# 5.3: Migration in Imposed Fields and Flows

$$\newcommand{\vecs}[1]{\overset { \scriptstyle \rightharpoonup} {\mathbf{#1}} }$$ $$\newcommand{\vecd}[1]{\overset{-\!-\!\rightharpoonup}{\vphantom{a}\smash {#1}}}$$$$\newcommand{\id}{\mathrm{id}}$$ $$\newcommand{\Span}{\mathrm{span}}$$ $$\newcommand{\kernel}{\mathrm{null}\,}$$ $$\newcommand{\range}{\mathrm{range}\,}$$ $$\newcommand{\RealPart}{\mathrm{Re}}$$ $$\newcommand{\ImaginaryPart}{\mathrm{Im}}$$ $$\newcommand{\Argument}{\mathrm{Arg}}$$ $$\newcommand{\norm}[1]{\| #1 \|}$$ $$\newcommand{\inner}[2]{\langle #1, #2 \rangle}$$ $$\newcommand{\Span}{\mathrm{span}}$$ $$\newcommand{\id}{\mathrm{id}}$$ $$\newcommand{\Span}{\mathrm{span}}$$ $$\newcommand{\kernel}{\mathrm{null}\,}$$ $$\newcommand{\range}{\mathrm{range}\,}$$ $$\newcommand{\RealPart}{\mathrm{Re}}$$ $$\newcommand{\ImaginaryPart}{\mathrm{Im}}$$ $$\newcommand{\Argument}{\mathrm{Arg}}$$ $$\newcommand{\norm}[1]{\| #1 \|}$$ $$\newcommand{\inner}[2]{\langle #1, #2 \rangle}$$ $$\newcommand{\Span}{\mathrm{span}}$$

In this section, the spatial scale of interest is such that the diffusion current can be considered negligible compared to the migration current. In addition, the medium is one in which generation and recombination of the charged species is negligible. Hence, the first and last two terms in Eq. 5.2.9 can be dropped. For carriers having a constant mobility, what remains on the right in Eq. 5.2.9 is proportional to the divergence of the electric field. By Gauss' law, this term is there-fore proportiopal to the net space charge. If the density of carriers is small, Gauss' law, Eq. 5.2.4,requires that E be solenoidal:

$\nabla \cdot \overrightarrow{E} = 0 \label{1}$

and Eq. 5.2.9 therefore reduces to

$\frac{\partial{\rho_i}}{\partial{t}} + (\overrightarrow{v} \pm b_i \overrightarrow{E}) \cdot \nabla \rho_i = 0 \label{2}$

In this "imposed field" approximation, the electric field is essentially determined by charges outside of the region of interest. Typically, these charges reside on boundaries and, in terms of the potential, $$\overrightarrow{E}$$ is governed by Laplace's equation. Thus, as an example, if the potentials of all boundaries were constrained, $$\overrightarrow{E}$$ would be determined by solving Laplaces equation subject to these boundary conditions, and that value of $$\overrightarrow{E}$$ "imposed" in Equation \ref{2}. For such a physical situation, each species migrates independently of the others, as is evident from the fact that the coupling between species afforded by Gauss' law is now absent.

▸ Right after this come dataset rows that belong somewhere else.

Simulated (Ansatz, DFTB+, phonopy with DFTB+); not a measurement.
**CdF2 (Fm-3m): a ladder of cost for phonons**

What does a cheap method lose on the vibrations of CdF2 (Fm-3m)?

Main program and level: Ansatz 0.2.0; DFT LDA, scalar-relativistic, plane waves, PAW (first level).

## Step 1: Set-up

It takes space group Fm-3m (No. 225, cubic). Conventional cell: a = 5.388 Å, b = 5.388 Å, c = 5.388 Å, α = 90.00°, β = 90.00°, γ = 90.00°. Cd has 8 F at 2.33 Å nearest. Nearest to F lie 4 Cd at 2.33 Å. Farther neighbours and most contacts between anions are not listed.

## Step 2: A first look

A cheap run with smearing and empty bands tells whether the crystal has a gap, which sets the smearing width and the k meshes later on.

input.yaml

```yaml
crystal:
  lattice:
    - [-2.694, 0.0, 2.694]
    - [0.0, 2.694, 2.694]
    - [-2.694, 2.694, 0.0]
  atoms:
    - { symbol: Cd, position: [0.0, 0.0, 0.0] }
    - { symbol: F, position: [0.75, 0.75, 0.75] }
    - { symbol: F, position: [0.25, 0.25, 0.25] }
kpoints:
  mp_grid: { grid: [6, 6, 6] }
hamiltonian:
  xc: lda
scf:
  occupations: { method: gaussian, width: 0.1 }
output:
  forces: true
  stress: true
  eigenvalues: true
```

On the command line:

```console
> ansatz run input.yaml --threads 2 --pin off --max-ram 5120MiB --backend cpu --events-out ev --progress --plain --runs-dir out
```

The assumption that the electric field distribution is not appreciably affected by the migrating species says that the net charge density is small but not necessarily zero. In general there is an electrical force density acting throughout the moving medium. As in all of this chapter, it is assumed that the effect of this force density on the relative velocity distribution $$\overrightarrow{v}(r,t)$$ is negligible. In this sense, the flow is also-"imposed."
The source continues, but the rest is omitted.